Ever pounding it
I did a strip four years ago addressing the "anti-pork" birgades on the right with exactly the condescencion and veiled masturbation humor it deserves. In a new article about the air-wasting of John McCain, the same guy who was bitching about this back then, Paul Waldman reminds us of the crucial issue here:
But those earmarks are a huge drain on the federal budget, right? Not really. In the 2008 budget, for instance, the Office of Management and Budget counted11,737 earmarks worth $16.9 billion. In the 2009 omnibus spending bill now being debated, Taxpayers for Common Sense found 8,570 earmarks, worth a total of $7.7 billion. Seems like a lot of money, until you consider how these totals compare to the size of the entire federal budget. The $16.9 billion in 2008 earmarks made up about six-tenths of 1 percent of the budget; depending on where the final numbers end up, this year's total will probably be much less. Moreover, as Mark Schmitt pointed out on Monday, most earmarks don't spend new money, they merely direct federal agencies exactly where to spend money that has already been appropriated.

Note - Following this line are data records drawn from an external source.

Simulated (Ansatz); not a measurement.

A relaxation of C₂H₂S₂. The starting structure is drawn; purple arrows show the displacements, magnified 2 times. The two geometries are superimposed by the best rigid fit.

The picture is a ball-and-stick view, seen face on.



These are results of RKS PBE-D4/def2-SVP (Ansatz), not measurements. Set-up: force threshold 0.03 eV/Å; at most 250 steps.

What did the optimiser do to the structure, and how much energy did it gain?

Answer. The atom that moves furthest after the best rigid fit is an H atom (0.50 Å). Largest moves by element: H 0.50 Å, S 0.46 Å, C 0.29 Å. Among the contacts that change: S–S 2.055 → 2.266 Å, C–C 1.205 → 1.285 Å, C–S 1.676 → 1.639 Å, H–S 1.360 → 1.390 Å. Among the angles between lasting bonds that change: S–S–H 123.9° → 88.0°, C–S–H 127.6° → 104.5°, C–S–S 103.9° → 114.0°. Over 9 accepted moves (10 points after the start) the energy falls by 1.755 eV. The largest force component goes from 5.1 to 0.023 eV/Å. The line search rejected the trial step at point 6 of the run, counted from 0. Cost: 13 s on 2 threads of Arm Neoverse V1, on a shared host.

One of my very first strips has pretty much become one of the governing philosophies of the country at this point: Republicans are never angrier, never more vocal, and never more concerned then when they're facing a non-existent problem.
"Going Galt"
One of my resolutions for 2009 is to actually put aside a weekend and read the entirety of Atlas Shrugged so I can base my declarations of its shit-tinted stain on human culture on the entirety of the book rather than the mere passages of it (if you consider a 30-page speech about the economic case for being an asshole a "passage") I have forced myself to read over the years to understand why several bloggers and pundits are as stupid as they are. I know smart people- friends and family alike- who have read this book and not actually turned into morons. It can be done.
Having not read the book in full, my attempt to summarize would be hypocritical, so this week's installment addresses not the book itself, but what right-wingers have interpreted from it, the newest form being their amazing scheme to make less money in order to not have to pay as many taxes on it. Dave Weigel said it best- it's the right-wing equivalent of "I'm going to Canada if Bush wins." In other words, it's something that right-wingers are whining about, won't actually do, couldn't do if they wanted, because it's stupid, and they're stupid, Jesus.
On a side note, I thought about what I could say to summarize everything I missed this last week while repairing my computer, and I settled on this: a Pulitzer Prize sits on the desk of a woman who just wrote a 400-word essay on Michelle Obama's arm fat. I am not only a cartoonist who yearns for the financial support of the print media establishment, but the son of a person who in fact works at the very paper that prints this woman's columns, and yet a reason to in any way possible defend the continued existence of this publication escapes me.